Page table is an array in RAM which maps virtual address to physical address. Each user process has its own page table and when a context switch happens, the page tables are changed as part of it. Each entry inside page table points to a page frame inside RAM. So a 32-bit virtual address has two parts: page table index (20 most significant bits) and page offset (12 bits because page size is 4096). Using page tabele index, we will get page frame. Inside page frame we use page offset to get the exact memory cell, the byte that the virtual address points to.

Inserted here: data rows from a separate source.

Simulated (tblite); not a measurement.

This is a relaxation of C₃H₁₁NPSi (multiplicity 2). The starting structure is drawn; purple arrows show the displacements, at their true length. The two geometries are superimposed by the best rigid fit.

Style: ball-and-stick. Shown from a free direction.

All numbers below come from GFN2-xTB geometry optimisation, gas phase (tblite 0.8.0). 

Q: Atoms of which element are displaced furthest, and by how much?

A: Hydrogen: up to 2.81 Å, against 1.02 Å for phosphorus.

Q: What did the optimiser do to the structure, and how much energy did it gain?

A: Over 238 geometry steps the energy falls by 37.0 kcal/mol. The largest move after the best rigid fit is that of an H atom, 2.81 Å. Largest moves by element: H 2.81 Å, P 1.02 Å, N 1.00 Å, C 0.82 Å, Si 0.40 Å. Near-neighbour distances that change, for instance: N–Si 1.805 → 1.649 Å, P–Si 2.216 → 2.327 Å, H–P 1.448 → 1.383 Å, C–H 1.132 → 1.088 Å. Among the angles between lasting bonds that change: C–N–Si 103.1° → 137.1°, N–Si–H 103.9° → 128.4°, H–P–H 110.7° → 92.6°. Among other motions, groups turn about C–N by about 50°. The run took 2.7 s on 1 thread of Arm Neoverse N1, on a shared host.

A naive way of organising page table would be to have one page table whose indices are 20 most significant bits of virtual address and whose values contain (among other things) physical address of page frame. That would be wasteful. If each entry is 4 bytes, a page table would require (2^20 * 4) bytes = 4MB of RAM. That is for each process. x86 instead breaks single page table into two: Page Directory and Page Table. Virtual address is also divided into three parts: index inside Page Directory, to get Page Table entry, index inside Page Table entry to get page frame address, and then the same 12-bit page offset to find the cell inside page frame. This way, each process will have to have a Page Directory but there is no need to allocate all Page Tables upfront. Instead Page Tables can be set up when they are needed.

Management of Pages

Physical address of Page Directory is stored in a special register and that registered is updated when there is a context switch. Entries in Page Directory and Page Table have same format. Along with address of corresponding page frames (or Page Table in case of Page Directory’s entry), it stores privilege level needed to access that page. The privilege level is a single byte so has two possible values. It depends upon CPU Privilege Level (CPL) – a two byte value on x86 which represents four levels. In page table entry, it only checks whether a page requires supervisor mode (CPL = 0) or not (CPL = 1, 2 or 3).

Page table entry also contains access type allowed: read and write. In contrast, access rights for segments are three: read, write and execute. So a page which is read only cannot be written to.

What about Linux?

As you might have noticed, this post hasn’t really lived up to its title and only talks about paging in x86. Time and other conditions permitting, we will discuss paging in Linux in a follow-up article.

80×86 segmentation & what Linux does with it

Background:

Address space segmentation basically means dividing all possible virtual addresses into groups – segments – and applying some properties on those segments, e.g. privilege level required to access them. Segmentation applies to virtual addresses so it comes into play before virtual-to-physical address translation takes place. In x86, segmentation is a relic from past. 286 didn’t have virtual addressing so it divided address space into segments so that processes could keep themselves to addresses in their own segments. Then 386 added virtual addresses but still kept segments.

Different types of addresses

In x86, there are three different types of addresses.

Logical
Linear
Physical

This requires two steps to translate from logical to physical address. Translation from logical to linear is described in this article. Translation from linear to physical is done using page tables and we might cover it in a follow-up article.

Logical address consists of two parts: segment and offset. Segment is basically an index into an array of 8-byte records (discriptors) stored in RAM. This array is called Global Discriptor Table (GDT). There is also a per-process Local Descriptor Table (LDT) but we will ignore it as it doesn’t play a significant role in this discussion.

Each entry inside GDT contains info about a segment that it represents: base address, range (max address), CPU privelege level needed to access it and some other info.

Linear address = base address from segment entry in GDT + offset part of logical address

So to convert a logical address into linear, take base address from segment entry in GDT and add offset to it.

What Linux does with it

Linux prefers to group addresses into sections and manage them during the linear-to-physical transition phase, instead of logical-to-linear transition phase. Therefore, it pretty much nullifies effects of segment part of logical address so that offset just represents linear address. It does create four different segments: two (code and data) for each user space and kernel space. But each segment’s base is zero and max range is 2^32 – 1, thereby nullifying segmentation. It does however use CPU privilege level so that CPU has to be in right privilege level for accessing segments in kernel space – kernel code and kernel data segments.